I'm new to Spark and Scala but have the following UseCase to play around.
I've n tweets and m companies, n >> m, both in an RDD. I want to join them together in order to check which companies are present in the tweet.
In iterative programming I'd do something like a nested loop join with a custom matching function.
In Scala and Spark I'm using the cartesian function on the RDD but this gives me an out of memory exception. I've already set spark.executor.memory to 12g
Here is my code
val tweets = sc.textFile("/Users/romeokienzler/Documents/proj/conferences/velocity15/mytwitter/tweets.csv");
val companies = sc.textFile("/Users/romeokienzler/Documents/proj/conferences/velocity15/mytwitter/companies.csv");
val tweetsHeaderAndRows = tweets.filter(s => s.count(_ == ',')==3).map(line => line.split(",").map(_.trim))

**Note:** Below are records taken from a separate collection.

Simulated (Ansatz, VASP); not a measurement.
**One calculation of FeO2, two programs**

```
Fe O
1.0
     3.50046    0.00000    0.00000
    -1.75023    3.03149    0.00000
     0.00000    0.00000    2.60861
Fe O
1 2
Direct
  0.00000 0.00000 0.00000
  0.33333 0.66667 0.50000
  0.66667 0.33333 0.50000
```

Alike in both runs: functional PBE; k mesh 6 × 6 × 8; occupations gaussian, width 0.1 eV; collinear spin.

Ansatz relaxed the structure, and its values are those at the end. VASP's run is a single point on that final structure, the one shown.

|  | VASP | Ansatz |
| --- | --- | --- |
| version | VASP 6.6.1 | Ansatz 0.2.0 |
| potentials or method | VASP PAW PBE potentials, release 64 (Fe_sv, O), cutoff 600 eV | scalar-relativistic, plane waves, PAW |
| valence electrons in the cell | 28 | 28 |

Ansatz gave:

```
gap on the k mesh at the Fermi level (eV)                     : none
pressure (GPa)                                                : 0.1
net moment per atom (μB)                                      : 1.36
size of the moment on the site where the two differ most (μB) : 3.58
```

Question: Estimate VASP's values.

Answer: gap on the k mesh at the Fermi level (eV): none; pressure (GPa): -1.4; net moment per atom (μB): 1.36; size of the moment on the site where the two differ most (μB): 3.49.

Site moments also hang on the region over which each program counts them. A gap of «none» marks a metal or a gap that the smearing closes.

val tweetsHeader = tweetsHeaderAndRows.first
val tweetsData = tweetsHeaderAndRows.filter(_(0) != tweetsHeader(0))
val tweetMaps = tweetsData.map(splits => tweetsHeader.zip(splits).toMap)
val companiesData = companies.filter(s => !s.equals("COMPANY_NAME_ID"));
val tweetsWithCompany = tweetMaps.cartesian(companiesData).filter(t => t._1("TEXT").toLowerCase().contains(t._2.toLowerCase))
val companyAndScore = tweetsWithCompany.map(t => (t._2,t._1("SCORE").toDouble))
val companyFrequency = companyAndScore.map(t => (t._2,1)).reduceByKey(_ + _)
companyFrequency.collect()
And here are the two files:
https://github.com/romeokienzler/developerWorks/raw/master/tweets.csv
https://github.com/romeokienzler/developerWorks/raw/master/companies.csv
What would be a better solution to do the join?
Thanks a lot in advance...